HOME > BLOG > Budgeting and Saving > Aussies hit record levels of credit card and personal loan debt

New research has shown that more Aussies are relying on borrowing money as debt hits a record high. According to finder.com.au, borrowing money on credit cards & personal loans has reached over $101.4 billion.


Personal loans are growing faster than credit card debt, with personal loan debt now equaling $59.6 billion. Whereas credit card debt sits at $41.8 billion owed.

Michelle Hutchison, Money Expert at finder.com.au, believes a lot of this extra debt is from over spending over the summer and festive season.

“Australian households are often struggling with expenses at this time of year," she said.

“The best way to finance unexpected expenses or unmanageable debt takes careful consideration so that you don’t end up struggling even more down the track.

“It really depends on what you need the money for, your credit profile and your ability to pay it back over a set period of time,” said Mrs Hutchison.

Consumer Action Legal Centre chief executive Gerard Brody said that borrowing more money to repay household bills was usually a sign that people were close to serious financial trouble.

"Borrowing for these expenses can lead to significant financial problems. Credit cards especially can be a debt trap. The fact that you only have to pay a minimum monthly repayment means that many people can be paying very expensive interest rates for years," he said.
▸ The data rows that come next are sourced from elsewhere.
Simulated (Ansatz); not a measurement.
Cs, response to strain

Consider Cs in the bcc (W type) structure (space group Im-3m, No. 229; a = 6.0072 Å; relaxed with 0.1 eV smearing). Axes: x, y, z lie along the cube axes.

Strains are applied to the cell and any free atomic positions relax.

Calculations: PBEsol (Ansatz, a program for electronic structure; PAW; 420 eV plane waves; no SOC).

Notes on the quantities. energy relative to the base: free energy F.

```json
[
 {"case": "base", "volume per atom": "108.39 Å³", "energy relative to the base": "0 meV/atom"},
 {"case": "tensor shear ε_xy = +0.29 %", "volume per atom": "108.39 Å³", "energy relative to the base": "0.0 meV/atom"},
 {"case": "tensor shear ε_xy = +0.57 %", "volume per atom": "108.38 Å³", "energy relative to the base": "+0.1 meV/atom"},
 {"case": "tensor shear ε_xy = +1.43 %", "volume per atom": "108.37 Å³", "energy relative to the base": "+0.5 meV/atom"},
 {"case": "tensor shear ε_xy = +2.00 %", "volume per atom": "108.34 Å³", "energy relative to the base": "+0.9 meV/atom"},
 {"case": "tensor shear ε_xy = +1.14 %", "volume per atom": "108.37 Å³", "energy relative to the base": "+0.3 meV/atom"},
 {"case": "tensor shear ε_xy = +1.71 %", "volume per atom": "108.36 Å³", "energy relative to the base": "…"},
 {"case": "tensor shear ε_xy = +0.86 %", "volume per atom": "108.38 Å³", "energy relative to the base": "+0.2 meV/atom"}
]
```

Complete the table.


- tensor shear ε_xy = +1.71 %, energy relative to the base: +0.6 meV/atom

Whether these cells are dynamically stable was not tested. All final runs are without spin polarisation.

If you find that you are starting to rely on your credit card and personal loans too often, it's important to start rethinking your finances. Here are a few quick tips to consider that may help you organise your finances.

• Consolidate your debts by increasing your home loan to pay them out or by rolling them into a credit card or loan with a low interest rate will only work to save you money if you actually work to pay them off quickly.

• List all of your ongoing expenses and start the process of elimination. Start by looking at contracts that are easier to cancel such as gym memberships, paid TV and phone plans. Unlike other commitments such as personal, car and home loans, these contracts can usually be cancelled quickly, immediately releasing some financial pressure.

• Prioritise your bills. Start by choosing the debt with the highest interest rate and start putting any extra money towards paying it off.

• Speak to your financial adviser if you feel like you are under serious financial stress. They will be able to give personalised advice to suit your own situation.